Thanks for everyone's help.

bikkr38
01-30-2003, 11:07 PM
please tell me how you did it, two weeks and I still cannot connect from both of my windows boxes, to linux, on one of my computers I can see my computer icon with the name I gave it and that it is a samba server 2.2.7 but when I click on it, asks for a password, type in the password, tells me wrong password, what am I doing wrong, when all three of my machines are on the network in windows I have no problems, printing sharing files or anything, when my machine has linux running, the others cannot send anything to the printer. when I use smbclient and the passwd I set up that works. going nuts please help!!!!!!!!!!

Fermat
01-31-2003, 12:01 AM
I'll try to help. I am by no means an expert. I'm still very new to the world of Linux.
For starters, I'd suggest start small. Don't worry about the printer yet. Get two computers up and running and make sure they can communicate with each other. nmblookup and ping commands for Linux were invaluable. nbtstat and ping commands for Windows are equally as invaluable. Make sure the computers can "see" each other.
I had 3 major problems along the way and this is how I resolved them.
My first problem was a computer naming problem. I tried to keep the same name for my Linuxbox in as many locations as I could find. I changed the computer name so they all matched in my Linuxbox in the smb.conf file, the network adapter GUI and also the hosts file.
Next, I was having a password problem. I kept getting rejected going from both Win>Lin and Lin>Win. I redid my user settings multiple times all with no luck. I think the problem was with PAM. Finally, I got fed up and erased my smb.conf file. My new smb.conf file is extremely small. I'm going to go back and add commands to it as I get more comfortable using Samba. I was having all kinds of trouble configuring my computer with the sample smb.conf files that I'd found on the net, so I saved one copy of my original smb.conf (I called it smb1.conf) and I deleted and made a new smb.conf with very few commands and only 1 share file (for now). My entire smb.conf file is only about 10 lines.
My third big problem took me the longest to fix but was really my own stupidity. When I installed RH8, I believe the default firewall gets set to the highest setting. I never changed it. So, I had no problem going from Lin to Win but I'd get a "network path not found error" every time I tried connecting from a Win box even though my Linbox would show up in Net Hood. I disabled all my firewall rules (for now).
Anyway, it all finally works.
Hope this helps.

ixthus
01-31-2003, 11:26 PM
Originally posted by bikkr38
I can see my computer icon with the name I gave it and that it is a samba server 2.2.7 but when I click on it, asks for a password, type in the password, tells me wrong password, what am I doing wrong

bikkr38,

I had the same issue, to resolve it I created a user w/ password and then created a folder by the same name in /home. So now when I select 'Samba Server' and get the confounded logon prompt, all I have to do is type in my user name and password.

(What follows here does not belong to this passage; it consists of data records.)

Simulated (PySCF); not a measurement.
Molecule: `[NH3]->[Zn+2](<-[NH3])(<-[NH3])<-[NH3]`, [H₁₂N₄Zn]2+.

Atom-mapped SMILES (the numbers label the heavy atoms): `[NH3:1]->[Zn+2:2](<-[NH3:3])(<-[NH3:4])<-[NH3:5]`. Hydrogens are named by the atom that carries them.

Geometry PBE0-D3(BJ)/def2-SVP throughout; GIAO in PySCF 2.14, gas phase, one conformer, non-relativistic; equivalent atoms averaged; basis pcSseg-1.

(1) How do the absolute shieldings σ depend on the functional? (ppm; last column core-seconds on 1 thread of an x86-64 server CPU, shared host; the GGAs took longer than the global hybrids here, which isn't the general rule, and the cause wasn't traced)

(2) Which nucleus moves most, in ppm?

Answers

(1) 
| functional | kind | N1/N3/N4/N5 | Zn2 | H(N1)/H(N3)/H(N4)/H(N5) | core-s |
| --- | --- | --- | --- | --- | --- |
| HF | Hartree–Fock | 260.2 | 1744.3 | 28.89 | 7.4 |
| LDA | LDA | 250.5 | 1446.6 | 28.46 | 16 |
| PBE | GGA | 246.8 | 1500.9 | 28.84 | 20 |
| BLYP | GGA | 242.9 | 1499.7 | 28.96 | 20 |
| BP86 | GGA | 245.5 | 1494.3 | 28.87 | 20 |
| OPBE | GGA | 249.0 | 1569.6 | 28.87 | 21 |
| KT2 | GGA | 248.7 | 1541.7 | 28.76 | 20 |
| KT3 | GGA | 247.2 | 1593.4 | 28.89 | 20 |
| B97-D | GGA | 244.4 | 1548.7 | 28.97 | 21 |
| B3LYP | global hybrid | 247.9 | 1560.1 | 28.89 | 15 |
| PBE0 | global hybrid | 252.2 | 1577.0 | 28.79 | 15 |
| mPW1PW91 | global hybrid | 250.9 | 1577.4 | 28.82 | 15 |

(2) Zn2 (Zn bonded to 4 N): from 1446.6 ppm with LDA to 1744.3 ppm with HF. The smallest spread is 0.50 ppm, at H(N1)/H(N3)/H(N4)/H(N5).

Configuring Samba (http://www.redhat.com/docs/manuals/linux/RHL-8.0-Manual/custom-guide/s1-samba-configuring.html)

st0rmrd
01-31-2003, 11:51 PM
swat is the only tool I use to set-up samba

anyhow, you need to make sure that you have set-up smbusers to reflect what your samba users are, for example if you have a windows user in the remote machine as user1 with password password1 then you need to let samba know (check your manuals for this, or just type man smbpasswd)

then set-up your shares (here you'll need swat, as far as I know, if you want to do it easily)
remember, under windows, you set-up user-level security, while under linux you set-up share-level if you don't want to be bugged with password (especially if you don't use passwords)

last thing with the printer: usually the command for printing is lpr -P printername filetobeprinted
but if you check man lpr you will notice that there is a command that tells lpr not to format or process the filetobeprinted but send it straight to the printer. why does that help? well, you will need to set-up the printer driver under windows, and this driver usually does all the formating, so if you're going to send something to linux to print change the printing command to this:

lpr -P printername -l filetobeprinted

that tells it to not format anything, and in the end it will return the same printing quality you get if you had the printer hooked up to a windows machine.

I don't remember where to get swat but I know must distributions have it in their packages, if not preinstalled. you'll need to change inetd.conf or xinetd to have it started but that is another question altogether (should be pretty straight forward though). and for any new printers, please use CUPS instead of the old LPRng. it has a web-based configuration accessible in localhost:631 (I think). and BTW, once you get swat started you can access it by localhost:901

stop your firewalls before working these outs (of the net of course) and then enable them with samba support... :D have fun!

bikkr38
02-01-2003, 12:25 PM
tell me what firewall, would be active I don't have any firewall software, except the one with my hub? now about printing here is what I get with nmap -sT ip address
the third line is 515/tcp open printer is that the port to my hub where the printer is attached?

ixthus
02-01-2003, 08:03 PM
Originally posted by bikkr38
tell me what firewall, would be active I don't have any firewall software, except the one with my hub?

I believe RH8.0 installs a firewall by default. In the Gnome menu you can find it under System Settings >> Security Level

Then you want to select customize and check off on eth0

st0rmrd
02-01-2003, 08:38 PM
Originally posted by bikkr38
tell me what firewall, would be active I don't have any firewall software, except the one with my hub? now about printing here is what I get with nmap -sT ip address
the third line is 515/tcp open printer is that the port to my hub where the printer is attached?

well it doesn't sound that it should be open at the firewall... samba intercepts any printer calls and then uses a system() call to the printer, using the lpr command in most cases. maybe the 515/tcp port is open for your printer to use with other linux systems etc. if you're not sure leave it for now and return later.

just to make this clear. if you ONLY use samba on a system, that is that a system connects to other systems only with samba, then the samba ports should only be allowed. I can't help you with the exact port numbers since my firewall uses ready scripts to be configured (I have SuSE), but my best guess would be the usual NetBios ports, around 137,138,139 or something like that. if you have launched nukes on irc on the early days you should remember those ports (it has been ages, though, and that is way I forgot them completely :p)

have you fixed everything else? is printer the last thing? because you should set-up the rest first, for example, even if you don't want to share anything or view anything, make sure it works before going to the printer. it will surely save you trouble debugging any problem later (of course if you don't want to share, after testing and having it work, stop using it. this is only supposed to make you comfortable with samba and checking that you have things set up correctly)

cowanrl
02-02-2003, 12:23 PM
bikkr38:

Usually if you have a firewall issue, you get the "network path not found error" as Fermat described when you click on the Samba server in Windows Explorer.

Since you are getting prompted for a password, they your problem is probably a user permissions issue.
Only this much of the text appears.